There is also a top little drive that crosses over a stone causeway originally built for Cobb & Co. The recent rain had water well over the crossing, which made it a bit more exciting and an excuse to tickle the little lever into action.

While the Hungerford/ Thargomindah Rd was open when we entered at Hungerford the day before, the 'Closed' sign had just been put up in Thargo. A quick check at the roadhouse confirmed that the strip to Quilpie was "open to 4WDs with caution".

The final leg is the least adventurous with way too much blacktop for my liking, but did throw up an unexpected corker, the Toompine Pub or as the two locals put it, "The pub without a town!"This is a compulsory stop and I would make it an overnight, as the mad-as-a-cut-snake pub manager, Jonesey, probably won't let you leave anyway! Daxy's Bar claims the best steaks in Queensland and the atmosphere in the 1893 bar is as good as it gets. Plenty of room to camp, they will even open up the local hall, where you can throw a swag down if the weather is lousy with dunnies and showers to boot. Fishing, yabbying, an old cemetery, opal fossicking an old mine, and Jonesey's pets including her camels, donkeys, alpacas, goats and calves are all there.

End of the road is Quilpie, situated just out of flood reach in most years on the Bulloo River. Take the time to have a good look around at Baldy Top Lookout, Lake Houdraman, and try your hand at opal fossicking. There are plenty of local businesses, an art gallery, the pub of course, and a bakery from which I must confess to having a diet-busting pie and old-fashioned cream bun!

Vinnie did us all proud and his legacy lives on in the Dowling Track. It is an excellent trundle with superb camping, iconic character-riddled pubs, classic outback towns, and enough dust, dirt and flies to make it a classic trek.
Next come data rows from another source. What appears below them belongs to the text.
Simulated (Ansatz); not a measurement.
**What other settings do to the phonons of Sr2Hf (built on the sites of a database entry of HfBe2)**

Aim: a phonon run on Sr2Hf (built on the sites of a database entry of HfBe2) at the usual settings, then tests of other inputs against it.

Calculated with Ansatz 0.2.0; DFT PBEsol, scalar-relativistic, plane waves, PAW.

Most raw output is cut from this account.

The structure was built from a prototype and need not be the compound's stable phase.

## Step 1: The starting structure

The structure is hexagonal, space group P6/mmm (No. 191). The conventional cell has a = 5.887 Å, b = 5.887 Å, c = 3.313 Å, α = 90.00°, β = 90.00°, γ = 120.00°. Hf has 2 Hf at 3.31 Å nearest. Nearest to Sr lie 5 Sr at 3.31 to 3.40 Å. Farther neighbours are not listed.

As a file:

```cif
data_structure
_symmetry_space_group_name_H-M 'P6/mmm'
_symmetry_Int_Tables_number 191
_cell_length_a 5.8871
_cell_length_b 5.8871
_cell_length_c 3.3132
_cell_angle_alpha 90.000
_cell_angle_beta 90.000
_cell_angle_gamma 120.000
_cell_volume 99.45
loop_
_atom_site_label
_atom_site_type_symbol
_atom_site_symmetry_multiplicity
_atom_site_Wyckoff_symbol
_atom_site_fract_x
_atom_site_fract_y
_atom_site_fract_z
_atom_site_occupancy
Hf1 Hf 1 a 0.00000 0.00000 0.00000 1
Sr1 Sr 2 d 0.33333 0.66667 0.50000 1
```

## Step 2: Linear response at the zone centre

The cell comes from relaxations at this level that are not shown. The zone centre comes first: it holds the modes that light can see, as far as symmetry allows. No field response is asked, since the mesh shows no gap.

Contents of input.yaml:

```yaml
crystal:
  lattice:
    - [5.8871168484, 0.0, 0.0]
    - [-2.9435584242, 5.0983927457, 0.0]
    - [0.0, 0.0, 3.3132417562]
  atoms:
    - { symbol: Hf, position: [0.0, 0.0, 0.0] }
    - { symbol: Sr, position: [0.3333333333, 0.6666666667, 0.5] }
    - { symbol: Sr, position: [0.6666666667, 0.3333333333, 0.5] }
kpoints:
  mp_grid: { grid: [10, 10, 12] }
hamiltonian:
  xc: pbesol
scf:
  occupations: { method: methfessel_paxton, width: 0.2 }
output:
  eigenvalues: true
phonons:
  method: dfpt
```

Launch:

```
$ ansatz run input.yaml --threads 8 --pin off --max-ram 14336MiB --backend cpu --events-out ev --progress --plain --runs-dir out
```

We have all been guilty of driving dirt-caked trucks with a certain pride. Hell, haven't I been outback! It is, however, very important to obey any road closures because while the road immediately ahead might look okay, down the track could be an impassable creek or dangerous washout. The main problem is people driving on closed roads digging ruts, which then require expensive repair. So, do the right thing and check road conditions before you leave home and then double-check at the local police station, roadhouse or information centre.

The red windows and caked-on mud, as we found out on this trip, is also a beacon for the local constabulary, who may well assume you have been driving on local closed roads, even though you may have legally been on roads hundreds of kilometres away. Big tyres and lifts can then become items of discussion, which may be alright, but as we found out, may not be okay!


On the long stretches there is nothing like some soothing music to help the miles slip by. In my truck there are two choices of music, country and western, and it is great to have a new CD on each trip. The connoisseur's choice for the Dowling Track was Slim Dusty Sittin on 80, a four-CD collection of Aussie truckin' classics from the master himself featuring a toe-tapping 80 songs. How good does it get?

While the kids and missus might want to throw themselves out the windows, this is an essential part of the outback education featuring classics like Red Roo Roadhouse, My Dad Was A Roadtrain Man, and Danger! Roadtrain.



Total distance 567km starting at Bourke, 68km to Fords Bridge, 64km to Yantabulla, 85km to Hungerford, 163km to Thargomindah, 113km to Toompine and then 74km to Quilpie or 'Mickey Merv' if starting in the northern hemisphere of Queensland.


Full range available with ample bush camping, back of pubs, campgrounds, national parks. If you cannot find something to suit on this trek, give the game away.


Supplies at all stops but full service in Bourke, Thargomindah and Quilpie.


Remote touring and condition dependent, but should not give any drama with care and diligence depending on how far off the track you venture.


Most navigators will do the deed. This brochure is a must. http://www.bourke.local-e. DowlingTrackBrochure.pdf


If you run out of fuel on this trip, either your trip computer is broken or you have a hole in your tank.


Mariala, Currawinya, Lake Bindegolly, Gundabooka and Clagoa all come into play depending upon which direction you are coming from.